What this doesn't explain, of course, is why AMD bothered. After many, many people asked what was going on, AMD explained that there was still a market in developing countries such as Russia and Mexico for a low-cost chip with reasonable performance. The Duron is famous in places like these for its low price and good performance, and AMD want to make sure that they're covering every single market available.
As noted earlier, Applebreds are Thoroughbred-Bs with 192KB of their L2 cache disabled. Some bored Russians (it's always the Russians) figured out how to enable all of the L2 cache, but warned that it didn't always work. AMD is probably selling Thoroughbred-Bs with partially nonfunctional L2 cache as Applebreds. This isn't always the case, of course, else these enterprising Russians wouldn't have been able to enable the rest of the L2 cache on theirs; I suspect that some Applebreds are semiborked Thoroughbred-Bs, and others might just be relabled Thoroughbred-Bs that haven't had all of their L2 cache tested and have only 64KB of it enabled so they can be sold as Durons. More information will be available as soon as I can find out just how often people can enable the cache on their Applebreds. Wow, I wish I spoke Russian.

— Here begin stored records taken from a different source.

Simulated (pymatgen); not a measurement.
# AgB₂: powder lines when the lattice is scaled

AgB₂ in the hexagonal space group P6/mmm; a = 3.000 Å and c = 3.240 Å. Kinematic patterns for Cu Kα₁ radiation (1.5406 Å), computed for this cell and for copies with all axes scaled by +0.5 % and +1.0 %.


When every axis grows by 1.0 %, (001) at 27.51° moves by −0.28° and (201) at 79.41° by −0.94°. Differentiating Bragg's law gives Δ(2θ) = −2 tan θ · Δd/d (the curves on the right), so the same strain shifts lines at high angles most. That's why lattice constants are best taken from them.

For those who are curious about the Duron's performance, the answer is simple: it's the same as always, roughly 80% (occasionally 95%, occasionally 60%) as fast as an Athlon (well, Athlon XP) at the same clock speed. These chips are now available in countries such as the United States and United Kingdom, so if you're curious about the new Duron for whatever reason and live in the US or Western Europe it should be easy to get one for the time being (although they'll be getting trickier and trickier to find as time goes on).
The Applebred Duron was also the last Duron ever produced. AMD's next attempt at a budget line was called the Sempron.
* Hardware usually ships a few weeks after release, and with "paper launches", the gap between release and ship date has been steadily widening. There are some exceptions, such as the Intel 865 chipset, which was actually available before its official release through normal retail channels. A refreshing change of pace, to say the least.
** Cores (the "hearts" of CPUs) are always given names while they're in development, and hardware people like to call their processors by their cores (such as "Katmai 500") to avoid confusion; there are usually multiple cores for each processor, and there are notable differences between each type of core. Intel usually name theirs after random places in California, and lately AMD have been naming them after horses. I still say that "Spitfire" and "Thunderbird" sound way better than "Palomino" and "Morgan," but I guess they don't feel the same way. @!ing horses.
*** New CPUs tend to be released at three different clock speeds exactly. One means they're having serious yield problems, two means they're cocky, four or more means they're worried.
` If you would like to know more about what exactly this means, AnandTech explains it briefly here: http://www.anandtech.com/cpu/showdoc.html?i=1252&p=5
`` Okay, stupid is harsh; after all, not everyone cares about their CPU. But I feel that if you're going to blow a thousand bucks on a computer, you might as well make sure it's not a piece of crap. Would you buy a car without checking anything or asking anyone first? I'd certainly hope not.